Step 2: Configure External Metrics in Auto-Scaler

For Kubernetes HPA:

metrics:
- type: External
  external:
    metric:
      name: websocket_active_connections
      selector:
        matchLabels:
          service: chat-server
    target:
      type: Value
      value: 1000  # connections per pod

For AWS:

Push custom metric to CloudWatch
Create Target Tracking policy with custom metric

Step 3: Tune Based on Behavior

Custom metrics require experimentation. The relationship between metric value and required capacity isn't always linear. Monitor, adjust targets, and iterate.

The Instrumentation Investment

Custom metrics require instrumentation—code changes to expose metrics, monitoring infrastructure to collect them, and integration with auto-scaling systems. This investment pays off for systems where infrastructure metrics are poor proxies for load, but don't over-engineer. Start with standard metrics; add custom ones when they demonstrably improve scaling behavior.
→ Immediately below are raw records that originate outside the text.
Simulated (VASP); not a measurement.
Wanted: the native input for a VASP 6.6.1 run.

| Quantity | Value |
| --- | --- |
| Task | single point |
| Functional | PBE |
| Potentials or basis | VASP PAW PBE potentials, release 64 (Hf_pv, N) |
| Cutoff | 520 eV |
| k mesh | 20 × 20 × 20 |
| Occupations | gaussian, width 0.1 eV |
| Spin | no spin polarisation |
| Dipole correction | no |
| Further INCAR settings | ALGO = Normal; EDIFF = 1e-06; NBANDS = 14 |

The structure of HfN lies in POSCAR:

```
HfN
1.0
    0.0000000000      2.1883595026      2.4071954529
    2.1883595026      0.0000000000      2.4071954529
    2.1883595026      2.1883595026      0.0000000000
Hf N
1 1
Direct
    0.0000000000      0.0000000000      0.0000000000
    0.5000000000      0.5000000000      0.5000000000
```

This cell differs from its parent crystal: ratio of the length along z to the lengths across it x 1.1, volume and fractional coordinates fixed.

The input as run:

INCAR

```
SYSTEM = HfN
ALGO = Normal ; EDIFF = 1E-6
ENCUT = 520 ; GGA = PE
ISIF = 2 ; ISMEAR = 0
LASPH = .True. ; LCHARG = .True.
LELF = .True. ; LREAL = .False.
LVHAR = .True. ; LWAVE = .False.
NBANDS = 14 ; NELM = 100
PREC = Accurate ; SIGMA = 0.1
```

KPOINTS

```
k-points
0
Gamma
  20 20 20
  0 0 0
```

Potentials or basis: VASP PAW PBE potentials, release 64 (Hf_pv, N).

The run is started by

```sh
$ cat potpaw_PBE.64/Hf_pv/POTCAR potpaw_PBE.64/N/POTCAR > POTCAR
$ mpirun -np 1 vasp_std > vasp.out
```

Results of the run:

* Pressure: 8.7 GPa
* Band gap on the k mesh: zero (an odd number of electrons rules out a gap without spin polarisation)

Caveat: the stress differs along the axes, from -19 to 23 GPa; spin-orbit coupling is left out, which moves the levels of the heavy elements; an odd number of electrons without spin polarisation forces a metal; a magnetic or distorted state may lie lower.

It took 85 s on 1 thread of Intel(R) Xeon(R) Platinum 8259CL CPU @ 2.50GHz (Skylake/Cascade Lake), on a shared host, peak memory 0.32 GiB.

Choosing the Right Trigger for Your Workload

With all these options, how do you choose? The answer depends on your workload's characteristics. Here's a decision framework:

Trigger Selection by Workload Type
Workload Type	Primary Trigger	Secondary Trigger	Why
Compute-bound API servers	CPU utilization (50-70%)	Request rate	CPU directly measures compute demand
I/O-bound API servers	Request rate or latency	Active connections	CPU is low even when overloaded
Async message consumers	Queue depth	Consumer lag age	Queue size directly measures pending work
Batch processing workers	Queue depth / job count	CPU (to avoid waste)	Job count determines capacity need
WebSocket/real-time servers	Active connections	Memory	Connections consume memory, not CPU
ML inference services	GPU utilization	Request queue depth	GPU is the scarce resource
Database read replicas	Replication lag OR read IOPS	CPU	Replica lag hurts consistency; IOPS indicates read load
Cache layer	Memory utilization + hit rate	Request rate	Cache effectiveness determines value

The Multi-Signal Approach:

Mature systems often use multiple scaling triggers with the following logic:

If (CPU > 70%) OR (RequestRate/Instance > 500) OR (QueueDepth > 10000):
    Scale Out

If (CPU < 30%) AND (RequestRate/Instance < 200) AND (QueueDepth < 1000):
    Scale In (after cooldown)

This approach:

Uses OR for scale-out (any signal indicating overload triggers expansion)
Uses AND for scale-in (all signals must indicate underutilization)
Is inherently conservative (easier to scale out, harder to scale in)

The Composite Metric Pattern:

Advanced operators create derived metrics that combine multiple signals:

load_score = 0.4 * normalize(cpu) 
           + 0.3 * normalize(request_rate) 
           + 0.3 * normalize(queue_depth)

Scale on: target load_score = 0.6

This weighted approach captures multi-dimensional load in a single metric, simplifying policy configuration.

Start Simple, Iterate

Don't over-engineer initial scaling configuration. Start with CPU (most common) or the single most relevant metric. Observe behavior under real traffic. Add complexity only when simple approaches demonstrably fail. Most production systems do fine with one well-tuned trigger.

Summary: Scaling Triggers

We've explored the full landscape of scaling triggers. Let's consolidate the key insights:

Key Takeaways

•CPU is common but not universal — Works for compute-bound workloads; fails for I/O-bound, memory-constrained, or latency-sensitive systems.
•Memory scaling requires caution — High memory might be a leak, not load. Use lower targets than CPU. Good as safety net.
•Queue depth is a leading indicator — For async systems, it's often the best primary trigger, directly reflecting pending work.
•Request rate ties directly to load — Better than CPU for synchronous services, especially I/O-bound ones.
•Latency is user-relevant but tricky — Powerful because it measures user experience; risky because it can oscillate.
•Custom metrics are powerful when needed — Worth the instrumentation investment for specialized workloads.
•Multi-signal is the production pattern — OR for scale-out, AND for scale-in, with the most responsive signal leading.

What's Next:

Now that we know what to measure, we need to define how to respond. The next page explores scaling policies—the rules that translate metric observations into scaling actions. We'll cover target tracking, step scaling, simple scaling, and scheduled scaling.

Page Complete

You now understand the full taxonomy of scaling triggers, from infrastructure metrics like CPU and memory to throughput-based, queue-based, latency-based, and custom application metrics. You can analyze a workload and select appropriate triggers that will drive effective, cost-efficient scaling behavior.